PIN Dennis Severs House

Performance Art from the 18th & 19th Centuries

Dennis Severs was a Californian born in post-war 1948 who made his home in a dilapidated house in Folgate Street in 1979 where the City ends and the East End begins. This area, which adjoins Spitalfields Market, was quite run down then compared to its present day up market appeal and numerous artists began to infiltrate the area setting up a variety of bohemian ‘hang-outs’.

The house itself is on the south side of Folgate Street, and dates back to 1724. It is one of many terraced of houses beloved of ‘turn-of-the-century’ Britain and is built from quite eye catching brown brick with red brick dressings and stands over four storeys high with a basement.

Dennis Severs` House in Folgate Street is a still-life drama created by the previous owner as an historical imagination of what life would have been like inside for a family of Huguenot silk weavers. It is part time capsule; part social study from 1979 to 1999 was lived in by the owner who gradually recreated the rooms as living period portraits in the style of former centuries.

The rooms depict the lives of a family of Huguenot silk-weavers from 1724 to the dawn of the 20th Century and has been described as both intimate and breathtaking. Visitors can follow the family’s fortunes through ascending generations, and the attendant sights, smells and sounds of the house take you further into their lives.
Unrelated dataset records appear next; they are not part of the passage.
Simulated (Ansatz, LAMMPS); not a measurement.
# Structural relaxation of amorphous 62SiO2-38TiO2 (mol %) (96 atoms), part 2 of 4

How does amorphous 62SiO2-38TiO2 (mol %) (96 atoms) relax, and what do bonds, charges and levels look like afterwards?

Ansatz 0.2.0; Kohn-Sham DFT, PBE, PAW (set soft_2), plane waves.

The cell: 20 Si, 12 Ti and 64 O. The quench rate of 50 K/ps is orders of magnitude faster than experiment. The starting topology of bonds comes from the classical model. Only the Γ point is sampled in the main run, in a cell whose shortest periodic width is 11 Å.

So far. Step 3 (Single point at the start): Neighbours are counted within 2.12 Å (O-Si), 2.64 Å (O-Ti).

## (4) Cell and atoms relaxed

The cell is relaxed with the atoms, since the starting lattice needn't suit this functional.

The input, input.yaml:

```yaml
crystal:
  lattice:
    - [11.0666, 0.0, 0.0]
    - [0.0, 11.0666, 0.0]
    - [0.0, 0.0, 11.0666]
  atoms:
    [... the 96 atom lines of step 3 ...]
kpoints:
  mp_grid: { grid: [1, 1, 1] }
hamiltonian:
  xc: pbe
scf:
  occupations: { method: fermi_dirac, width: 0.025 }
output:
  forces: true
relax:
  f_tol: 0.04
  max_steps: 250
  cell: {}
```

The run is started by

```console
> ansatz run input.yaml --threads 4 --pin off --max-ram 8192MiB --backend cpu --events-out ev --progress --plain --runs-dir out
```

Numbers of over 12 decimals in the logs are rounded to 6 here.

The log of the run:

It was the owners intention that visitors should enter the house it is as if they had passed through the surface of a painting giving way to a sensual exploration of imagination against an 18th century backdrop.



What’s it all about

Visitors are asked to imagine that they have just walked into the home of Huguenot silk weavers, the Jervis family, who can be ‘sensed’ but not seen. Clearly Severs was a method artist because when he restored the house he immersed himself in the period with no ‘mod cons’ like electricity or modern plumbing. Each room is expertly recreated in the style of the day straddling two centuries and creating fascinating studies from Georgian and Victorian domestic life.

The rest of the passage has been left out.